Sprinkle seed thinly over the drill and use the back of the rake to draw soil back over.

Wide Drills with Compost Bed

These are made as above but deeper, and the bottom is covered with a layer of peat, or leaf mold or spent potting compost. The seed is sown onto this and the soil drawn back over.

Seed Mats & Tapes

With these there’s no need to prepare a proper seed bed, worry about any seed drills, or sowing and spacing seeds. Use seed mats for flowers and seed tapes for vegetables.

Broadcasting

This method is used for sowing seed of grass, wild flowers and green manures.

The soil should be prepared for seed, and allowed to stand to remove the first crop of weeds. This becomes your stale bed.

Broadcasting involves casting seed out of the palm of the hand as evenly as possible over a larger area. Seed directions are usually terms of grams or ounces of seed per square metre or yard. Mechanical seed broadcasters are also available.

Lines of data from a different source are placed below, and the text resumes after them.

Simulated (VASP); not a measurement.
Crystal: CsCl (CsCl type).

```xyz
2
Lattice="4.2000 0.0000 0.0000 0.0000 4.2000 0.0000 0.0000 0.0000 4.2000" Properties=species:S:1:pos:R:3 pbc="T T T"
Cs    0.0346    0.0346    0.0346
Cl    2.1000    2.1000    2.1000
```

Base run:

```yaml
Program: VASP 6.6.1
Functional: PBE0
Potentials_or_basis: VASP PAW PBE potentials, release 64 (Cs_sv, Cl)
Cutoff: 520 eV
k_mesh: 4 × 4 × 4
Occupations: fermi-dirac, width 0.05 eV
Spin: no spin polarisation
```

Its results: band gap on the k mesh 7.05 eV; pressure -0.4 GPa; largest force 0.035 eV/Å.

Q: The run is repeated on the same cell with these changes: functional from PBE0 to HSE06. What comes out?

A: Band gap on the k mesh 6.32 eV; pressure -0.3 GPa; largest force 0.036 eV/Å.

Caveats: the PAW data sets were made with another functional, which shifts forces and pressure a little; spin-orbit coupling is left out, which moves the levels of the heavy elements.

So you need some method of gauging a square metre (or yards). For example you might take a tape down one side and stand fully astride from the first metre length. You can then reach out to an area of approximately one square metre.

Second, you need to approximate the weight of seed to the amount you see in your palm. This will allow you to pick out the seed from the packet perhaps 2 or 3 times to cast the correct amount evenly over every square metre (or sq yard).